Make ’em laugh, make ’em cry, make ’em wait, says the old advice to aspiring writers. I’ve done the last with my story about Eleanor, Duchess of Haverford. I’m having a go at the first two. Here’s a bit. What do you think? And what do you want to share?
Ah yes. Of course. It should have occurred to her, but it had not. She had been about to ascend to the traditional chambers of the Duchess of Haverford—an entire suite of rooms that mirrored and were adjacent to the duke’s suite.
Another reminder that she was no longer the mistress of this house and the other houses of the ducal estates. She climbed the stairs with her heart sinking, turned into the family wing, and stopped at the indicated door.
Tears welled in her eyes. The suite had been fully refurbished. She saw new wallpaper and drapes in her favourite colours, the comfortable chairs that had sat for years either side of her fireplace looking as fresh as the day they were purchased, now each side of her new fireplace. Above it was the same painting of her two sons as little boys that had been over her mantle since the day the painter delivered it.
She drifted around the room, touching one familiar item after another, and stopping to examine the new pieces that someone had selected with care and an eye to her comfort. A warm throw rug in soft fur. A replacement for the old footstool that had always been just a little too low.

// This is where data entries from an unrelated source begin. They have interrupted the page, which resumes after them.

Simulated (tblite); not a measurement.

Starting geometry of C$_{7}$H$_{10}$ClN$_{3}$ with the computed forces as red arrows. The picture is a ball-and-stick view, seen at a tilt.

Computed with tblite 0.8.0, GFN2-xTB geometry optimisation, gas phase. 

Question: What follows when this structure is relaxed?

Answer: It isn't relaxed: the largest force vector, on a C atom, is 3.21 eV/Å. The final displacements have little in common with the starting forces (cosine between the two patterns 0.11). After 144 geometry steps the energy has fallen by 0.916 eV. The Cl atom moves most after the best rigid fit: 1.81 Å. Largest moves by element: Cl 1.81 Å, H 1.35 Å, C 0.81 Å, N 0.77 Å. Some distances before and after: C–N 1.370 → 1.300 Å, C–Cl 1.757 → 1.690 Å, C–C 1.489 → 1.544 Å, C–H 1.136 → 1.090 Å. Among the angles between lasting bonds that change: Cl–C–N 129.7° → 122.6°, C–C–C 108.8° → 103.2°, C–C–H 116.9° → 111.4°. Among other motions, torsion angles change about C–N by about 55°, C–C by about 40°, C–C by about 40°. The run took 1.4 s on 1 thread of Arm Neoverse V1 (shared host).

And, yes, the fireplace chairs had been recovered, but the original fabric had been copied exactly.
Following her dresser through the door into her new bedchamber and beyond into her dressing room, she found the same touch, redolent of love in every detail. Her study, too, on the other side of the sitting room, was perfect—almost a duplicate of the one she had created in the duchess’s quarters, with her delicate desk, all her books in glass-doored bookshelves, and her own comfortable reading chair. The one addition was delightful: a window seat from which she could look over the formal gardens enclosed in the u-shaped formed by the main house and the two large wings that stretched towards the river.
It must have been Charlotte. For the first time in months, Eleanor allowed the hope that she had been forgiven to unfurl in her heart.
I love Aldridge. I’ve read A Baron for Becky and To Wed a Proper Wife. I was wondering in which other book does Aldridge first meet Charlotte? Thank you.
Aldridge had actually met Charlotte just before the start of A Baron for Becky, but she was way too young for him, and has good reason to stare clear of rakes. This is part of the backstory that is mentioned in To Tame the Wild Rake, which tells of how Charlotte and Aldridge finally come together.